Canada's Economic Action Plan is approaching six years old. As is the case with most six-year-olds, there is still some significant work to do. It has served as a road map through the depths of the recession, infrastructure spending programs and was packaging for a number of other legislative reforms important to the Government.
Missing from the plan, however, are important policy enablers for the Canadian labour force. Canada is faced with a changed economy and the labour force has to be more flexible and mobile than ever to meet the demands of employers. The House of Commons Standing Committee on Finance listens to stakeholder groups and Canadians each year when providing advice to the Government on fiscal and budgetary policy. The below is a close representation of a part of the testimony provided on October 29, 2014.

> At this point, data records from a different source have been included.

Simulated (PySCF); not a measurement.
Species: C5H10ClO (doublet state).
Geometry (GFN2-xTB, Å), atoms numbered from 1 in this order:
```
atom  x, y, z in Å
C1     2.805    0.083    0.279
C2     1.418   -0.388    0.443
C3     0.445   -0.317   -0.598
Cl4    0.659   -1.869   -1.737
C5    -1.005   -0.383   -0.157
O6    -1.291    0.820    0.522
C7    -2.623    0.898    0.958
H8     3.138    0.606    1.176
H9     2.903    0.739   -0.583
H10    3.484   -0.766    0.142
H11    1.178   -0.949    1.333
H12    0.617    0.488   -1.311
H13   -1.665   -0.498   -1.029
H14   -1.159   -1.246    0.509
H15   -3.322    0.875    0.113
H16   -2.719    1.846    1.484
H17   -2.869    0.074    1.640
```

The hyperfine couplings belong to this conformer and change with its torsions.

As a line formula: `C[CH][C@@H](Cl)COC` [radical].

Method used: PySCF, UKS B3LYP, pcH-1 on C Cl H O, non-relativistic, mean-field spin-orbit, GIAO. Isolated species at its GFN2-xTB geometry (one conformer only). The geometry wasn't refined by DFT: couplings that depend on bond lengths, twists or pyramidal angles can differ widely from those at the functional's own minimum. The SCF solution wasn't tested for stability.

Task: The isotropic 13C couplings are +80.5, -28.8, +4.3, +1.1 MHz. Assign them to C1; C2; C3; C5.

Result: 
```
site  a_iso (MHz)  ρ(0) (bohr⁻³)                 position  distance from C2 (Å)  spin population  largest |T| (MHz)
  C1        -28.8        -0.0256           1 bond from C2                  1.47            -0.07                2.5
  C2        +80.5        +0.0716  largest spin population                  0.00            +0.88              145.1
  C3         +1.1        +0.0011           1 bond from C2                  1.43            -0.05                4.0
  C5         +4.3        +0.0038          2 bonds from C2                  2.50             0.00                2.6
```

Economists would argue jobs are essentially a private sector responsibility. However, Governments around the world are quick to take credit when new jobs are created and logically government does have a role to play. Governments set the rules of the game in any economy. That's what "Action Plans" are all about.
The Canadian federal government can easily improve stewardship of the economy by creating incentives for workers to be more mobile when seeking new work. Assisting with mobility measures in the Canadian labour market could encourage people who wouldn't otherwise go to where the work is -- and get them there when employers need them. This can be done a number of ways; either through new tax credits or a restructure of existing Employment Insurance benefits -- and do it all rather cheaply compared to other government spending. A mobility assistance measure would ease the strained (and politically charged) Temporary Foreign Worker program by transiting Canadians to labour markets where their talents are required. Even if the measure helps a Canadian take a short duration position it helps the economy and the country. A mobility measure could encourage people to get off Employment Insurance and start working again if work is available in other parts of Canada where their talents are required -- a noble cause on both fronts.
Canada's construction industry is a prime example of an industry not functioning at full speed because of labour market and fiscal policy constraints. All construction work is temporary. All construction work is transitory and skilled trades people are dispatched or travel wherever the work may be. The lucky ones get travel assistance from either the construction employer or a large purchaser of construction. The not so lucky ones are out of pocket for the entire travel cost before they even start working. The existing permanent relocation tax credit (in the Income Tax Act) doesn't make sense or apply to the mobile workers our country needs the most. No one is moving their family and home for a six week job on a large project being built in Saskatoon when your kids, wife and home is in Welland, ON.
Canada needs a change in incentive policy for in demand occupations when relocating for temporary work. It doesn't matter to industry if it is a tax credit or an EI grant -- industry is united in principle. Parliament had a chance to do something late last winter with Bill C-201, however, this Bill was handily defeated because of partisanship. Mobility and getting a job is a non-partisan issue to Canadians. The Government of Canada introducing a mobility assistance policy for in demand workers is not a partisan act. The Government expense getting them to jobsites today means tax revenues tomorrow from the worker, the capital asset they are building and the company doing the work.
A small (in government spending terms) $4 million dollar pilot project in forgone tax revenue (money the government never had in the first place by the way!) according to projections could return $12 million in income tax paid by individuals alone. A small pilot project doesn't need to radically alter the Income Tax Act -- Employment and Skills Development Canada Minister Jason Kenney could pick a few occupations most in need in need in the labour market and choose a few major projects in conjunction with the Finance Minister Joe Oliver, to determine eligibility in the pilot. Federal Budgets are about wise spending choices and this modest pilot certainly falls into the frugal category when you look at the breadth of public program spending in Canada. For example, Public Works and Government Services indicated recently the various departments in Ottawa spent about the same amount on polling in 2013 as this request.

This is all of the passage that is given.